Fig. 1. Representative Ellagitannins with Various Components

Prof. Yamada of Kwansei Gakuin University, who passed on in November 2019, had aimed to synthesize as many ellagitannins as possible, ideally all.1013) The author joined Prof. Yamada’s group for 3 years from 2015. This review describes representative studies reported by Prof. Yamada and coworkers during 2017–2023 and briefly introduces recent reports by other groups.

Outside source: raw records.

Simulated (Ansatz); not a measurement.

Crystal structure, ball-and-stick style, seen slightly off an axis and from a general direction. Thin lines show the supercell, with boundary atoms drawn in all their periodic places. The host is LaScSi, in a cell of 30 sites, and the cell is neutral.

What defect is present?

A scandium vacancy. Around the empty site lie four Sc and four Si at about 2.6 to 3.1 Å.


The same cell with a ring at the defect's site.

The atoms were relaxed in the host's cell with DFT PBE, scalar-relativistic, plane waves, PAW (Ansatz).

2. Method for Constructing a 3,6-(R)-HHDP-Bridged Glucose

The HHDP group in ellagitannins exhibits axial chirality due to the restricted rotation of the tetra-ortho-substituted aryl–aryl bond. The axial chirality tends to be controlled by the location of the HHDP bridge in D-glucose. For example, when the HHDP group is bridged between the oxygenated 3- and 6-positions (3-O and 6-O) of D-glucose, its axial chirality is generally R.2) Considering that the HHDP group is biosynthesized through β-PGG (1), the 3,6-O-(R)-HHDP-bridged glucose is biosynthesized via the flip of the pyranose ring of 1, as the conformation changes from an equatorial-rich chair to an axial-rich chair.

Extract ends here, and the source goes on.